11 years ago.... The Dreaded Gym
For years whenever I’m at a social event and it’s discovered that I’m a Personal Trainer I get lots of comments saying: ‘Oh you must be really fit and you must work out every single day’. That on top of the usual glancing over at my plate to see whether what I’m eating is what they consider healthy or not. This is where I can’t help but wonder which mental image of a Personal Trainer they’re comparing me to? Are they referring to the fit girls and fit men that stand in front of mirrors taking gym selfies and posting them on Instagram? Or do they have a vision of me waking up at the crack of dawn going for a run around the Marshwood Vale? I do neither. It could be argued that my fitness levels are well above average but this is definitely not due to me spending time on the cross trainer or a treadmill. in fact I’d go as far to say that I hate treadmills. I’m an outdoorsy nature loving hike addict who loves to move and dance in every shape and form (other than going to a boring machine filled gym).
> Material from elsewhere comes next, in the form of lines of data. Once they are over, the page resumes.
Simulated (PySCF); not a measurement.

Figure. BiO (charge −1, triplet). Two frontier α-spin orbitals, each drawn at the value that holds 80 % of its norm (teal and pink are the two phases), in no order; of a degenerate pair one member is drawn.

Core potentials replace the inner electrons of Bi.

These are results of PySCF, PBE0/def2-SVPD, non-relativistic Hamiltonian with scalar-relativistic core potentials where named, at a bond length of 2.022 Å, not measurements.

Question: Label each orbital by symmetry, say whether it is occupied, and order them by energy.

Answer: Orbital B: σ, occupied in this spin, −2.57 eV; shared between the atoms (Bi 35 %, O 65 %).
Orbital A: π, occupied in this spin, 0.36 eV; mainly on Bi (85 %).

Going back 11 years I was a size 24. I weighed 17 and a half stones. My body confidence levels were at an all-time low and I was a serial comfort eater. I remember the day that I decided that I was going to join a gym. I was greeted by a tall slim lady who although very lovely, didn’t realise how unfit I was. We filled out all the relevant forms and headed on to the gym floor for my induction. Where this might certainly not have been the case, I felt that everybody was staring and laughing at me. I felt ashamed and embarrassed that had let myself become so big. The trainer began in a bubbly voice: ‘Right then Charlie, we’re going to start with the treadmill.’
My mouth went dry, my legs felt like jelly and I got on to the dreaded machine. The trainer pressed start and quickly increased the speed not realising that walking was about all I was capable of. I didn’t want to embarrass myself by telling her that I couldn’t go anything faster than a slow walk so I carried on. After two minutes I was gasping for air, after three minutes I thought I was going to collapse and after four minutes when she said ‘Right now Charlie, we going to start the workout’. I quickly hit the emergency stop button and held back my tears as I’d convinced myself that I was about to have a heart attack.
That was my very short lived gym experience. I quickly left never to return to that gym and went home to eat what I remember was a gigantic meat feast pizza in an attempt to myself feel better. It wasn’t until a couple years later when my size was becoming a serious health issue that I decided to try and find a Personal Trainer. I did manage to lose a stone in those two years however there was a long way to go and I felt that I didn’t know what to do or how to get to my end goal of being a size 12. The search for a PT was on.